Fall 2024 was so warm that our daffodils sprouted in November. They grew to almost 4 inches tall before it became cold enough to discourage them from getting taller. At the time, I assumed they were a lost cause for spring blooms. “If the bulb has sprouted and then the weather becomes too cold for it to keep growing,” I reasoned, “it probably won’t re-sprout in the spring.” I resigned myself to missing our cheerful row of daffodils in Spring 2025. Happily, I was wrong. When the weather warmed up, the daffodil leaves started growing where they left off in November and produced full-sized plants with full-sized blooms. Conclusion: Daffodils are extremely hardy!

While we always look forward to the daffodil blooms, Ted and I are tired of deadheading and pruning the many roses a 2010 landscaper planted around our property. Last fall and this spring, Ted dug out all but four of those rose bushes, ran them through his wood chipper, and replaced most of them with annuals. The remaining roseless area was a large. empty bed at the garage corner of the house. We had curbing and landscape rock put into that bed several years ago, and we didn’t want to remove it, so we needed to replace those prickly roses with something big to fill that space. We chose a lilac bush. It won’t need nearly as much care as roses did, and the blooms smell wonderful when we walk near them. You can see in the photo that it has lots of room to grow before it will need pruning.

The redbud tree we planted a few years ago started dying late last summer and gave up the fight over the winter. The nursery folks were greatly surprised to hear that a redbud tree didn’t survive, since redbud trees are indigenous to Missouri. We like seeing the redbud blooms in the spring, so we decided to try another one. We had a few blooms from it this spring and we look forward to lots more in the coming years. The new redbud is the little one behind the landscaper on the right. It has some growing to do to catch up with its dead predecessor.

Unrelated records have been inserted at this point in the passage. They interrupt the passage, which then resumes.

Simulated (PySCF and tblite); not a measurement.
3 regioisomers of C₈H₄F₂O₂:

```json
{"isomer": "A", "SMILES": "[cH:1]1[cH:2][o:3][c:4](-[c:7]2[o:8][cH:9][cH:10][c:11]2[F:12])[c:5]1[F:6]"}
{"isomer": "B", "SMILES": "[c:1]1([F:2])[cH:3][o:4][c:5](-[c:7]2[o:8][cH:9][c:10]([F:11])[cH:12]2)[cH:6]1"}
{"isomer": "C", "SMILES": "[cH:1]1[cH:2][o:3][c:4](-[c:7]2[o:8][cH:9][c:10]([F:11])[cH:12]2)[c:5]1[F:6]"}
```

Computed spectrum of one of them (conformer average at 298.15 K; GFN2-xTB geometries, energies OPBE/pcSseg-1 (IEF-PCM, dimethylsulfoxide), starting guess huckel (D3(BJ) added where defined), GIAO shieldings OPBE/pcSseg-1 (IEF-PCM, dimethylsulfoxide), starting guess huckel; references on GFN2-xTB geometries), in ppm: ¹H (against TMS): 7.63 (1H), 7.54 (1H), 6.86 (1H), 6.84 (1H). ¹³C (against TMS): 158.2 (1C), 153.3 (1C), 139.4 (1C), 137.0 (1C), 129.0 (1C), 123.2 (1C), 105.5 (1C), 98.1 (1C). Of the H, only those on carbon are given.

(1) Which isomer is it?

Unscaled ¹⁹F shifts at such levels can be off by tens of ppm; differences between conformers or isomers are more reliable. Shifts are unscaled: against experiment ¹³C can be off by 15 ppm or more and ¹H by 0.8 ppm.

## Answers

As I was talking my daily walk on May 5, I saw this pretty cloud. Someplace east of us, thunderstorms were forming.

On May 15, I was driving to the mall to do some shopping and saw this huge cloud. I stopped to take a picture of it and to call Ted, telling him it would be worth his time to go to the top of the hill behind our house (less than a half-mile away) to give his meteorological heart a thrill.

From near our house, the above cloud looked pretty amazing but when I got to the mall, which is on high ground with a big parking lot and no trees to block the view, I was awestruck. I couldn’t believe what I was seeing! This cloud extended 180 degrees from north to south on the eastern horizon. I have never seen a cloud that covered half of the horizon! Obviously, a line of thunderstorms was developing–probably in Illinois.

About an hour later, when I finished shopping, the sun was setting and it cast a rosy glow on the same cloud formation. The cloud still covered 180 degrees of the horizon and the thunderstorms were still developing. When I got home, Ted and I checked the radar and saw a solid line of severe thunderstorms stretching from just southeast of St. Louis to Chicago. Wow!

The next day, May 16, I needed to do some shopping at the Galleria in the Central West End area of St. Louis. There were some weather watches posted, but the storms were not expected to reach our area for another two hours–more than enough time for me make the trip and to be home before the storms hit. When I finished shopping, I checked the radar again to see if I should run some errands in our home area or if I should go straight home. It looked iffy, so I decided to make the call when I was closer to home.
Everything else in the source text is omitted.